Is there failure without redemption? Loss without hope? The poems in Cynthia Neely’s I’ll Dress Myself in Wilderness and You explore these timeless questions through heartbreak (the loss of an unborn child) and optimism (a second chance), through self-recrimination and doubt, but also through love, a deep and abiding love, of the natural world and of the people in the author’s world. These poems lead the reader through the struggles of both holding on and of letting go.
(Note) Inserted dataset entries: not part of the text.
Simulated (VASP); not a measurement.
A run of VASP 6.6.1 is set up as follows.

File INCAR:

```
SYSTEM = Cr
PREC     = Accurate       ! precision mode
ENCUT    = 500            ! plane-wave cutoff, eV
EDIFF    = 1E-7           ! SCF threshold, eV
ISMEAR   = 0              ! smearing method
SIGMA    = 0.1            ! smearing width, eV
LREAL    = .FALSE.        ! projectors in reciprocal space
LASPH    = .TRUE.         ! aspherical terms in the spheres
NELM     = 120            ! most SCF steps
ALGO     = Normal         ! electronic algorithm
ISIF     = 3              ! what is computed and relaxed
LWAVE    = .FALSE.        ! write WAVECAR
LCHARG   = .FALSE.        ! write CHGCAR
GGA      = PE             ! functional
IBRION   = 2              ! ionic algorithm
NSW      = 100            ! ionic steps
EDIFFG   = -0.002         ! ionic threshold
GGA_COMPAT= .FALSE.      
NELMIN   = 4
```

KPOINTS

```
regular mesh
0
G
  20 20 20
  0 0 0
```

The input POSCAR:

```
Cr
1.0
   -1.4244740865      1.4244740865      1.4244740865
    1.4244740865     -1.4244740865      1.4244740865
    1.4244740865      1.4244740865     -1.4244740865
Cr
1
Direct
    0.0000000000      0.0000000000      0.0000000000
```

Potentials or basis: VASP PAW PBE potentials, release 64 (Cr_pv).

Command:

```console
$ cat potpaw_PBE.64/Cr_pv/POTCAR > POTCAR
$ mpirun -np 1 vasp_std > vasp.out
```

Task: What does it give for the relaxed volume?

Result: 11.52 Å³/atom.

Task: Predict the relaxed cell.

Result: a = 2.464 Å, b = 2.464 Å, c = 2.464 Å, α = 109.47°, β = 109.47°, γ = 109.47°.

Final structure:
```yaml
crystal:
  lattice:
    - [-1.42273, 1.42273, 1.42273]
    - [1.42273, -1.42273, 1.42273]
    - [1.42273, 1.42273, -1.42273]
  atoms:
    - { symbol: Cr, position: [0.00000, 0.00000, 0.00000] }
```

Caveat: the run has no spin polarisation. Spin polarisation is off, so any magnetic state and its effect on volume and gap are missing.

Cynthia Neely writes stunningly of loss: the amplification of empty houses, the diminishment of metaphorical appetites, and most movingly-in “A Confession of Twenty-One Parts”-to her unborn. “Even when it’s gone it lingers. / Even a body of water / skimmed with ice / still breathes.” These poems with their twining of the Cascadia environment and the poet’s own life are a gift. Neely has arrived at the important questions in her work: “Is this how the beginning ends?-A slow kiss / to another’s sigh?” There’s only one way to find out.
–Susan Rich, author of Blue Atlas
Compelling, elegant, and linguistically dynamic, I’ll Dress Myself in Wilderness and You is filled with poems that perfectly balance emotion and intellect, painting intimate portraits of identity, loss, and nature. Neely showcases a true talent for imbuing the smallest human details with authenticity and layered meanings. Each poem maps out the human heart in relation to that larger earth heart in all their internal conflicts with precision and grace. With vivid and accessible language, I’ll Dress Myself in Wilderness and You reminds us of the beautiful complexities of being human.
–John Sibley Williams, author of As One Fire Consumes Another
I admire how these lyric poems take us so compellingly into the wilderness of bird and branch, boulder and snowfall, even as they take us into the wildness of the human heart. There is grief, a down-to-the-bone keening, and, in counterpoint, like music, love. The real thing. The baffling, messy, paradoxical, thin stubble kind. And I love that about this collection.
–Derek Sheffield, co-editor of Cascadia Field Guide: Art, Ecology, Poetry and poetry editor of Terrain.org
“Sorrowing I love best. It sings like a saw,” Cynthia Neely writes, considering the stages of grief. In spite of the personal tragedy at the core of I’ll Dress Myself in Wilderness and You, Neely’s newest collection overflows with profound reverence for all life-from people to pines and beetles to birds. In each poem she finds an original music to convey worry, self-doubt, loss, or enduring love, using a variety of forms that come together like one long ode to breath. A deeply honest, deeply moving, deeply beautiful book.
–Susan Cohen, author of Democracy of Fire
“It’s not the leaving that’s grieving me / it’s all the grieving I’ll have to leave behind,” writes Cynthia Neely in I’ll Dress Myself in Wilderness and You. Neely resolutely studies layers of grief: the loss of an unborn child, a world lost to climate change and fire, her son’s retreat into divergent choices. All this and more is chanted in delicate form and craft, in ghazals and subtle rhyme. Deeply rooted in the Pacific Northwest, she continually finds wisdom in the living world-which, ultimately, becomes a mirror for our own suffering and survival. These poems find solace in connection with the land and with others but never deny the reality of longing.
–Dion O’Reilly, author of Sadness of the Apex Predator


Cynthia Neely
Cynthia Neely’s collection, Flight Path, (2014) was an Aldrich Book Contest finalist. Broken Water, (2011) won the Hazel Lipa Prize for Poetry from Flyway: Journal of Writing and Environment. Passing Through Blue Earth (2016) won Bright Hill Press Chapbook Contest. Her essay work has appeared in The Writers’ Chronicle and Cutthroat, and her poetry is in numerous journals and anthologies.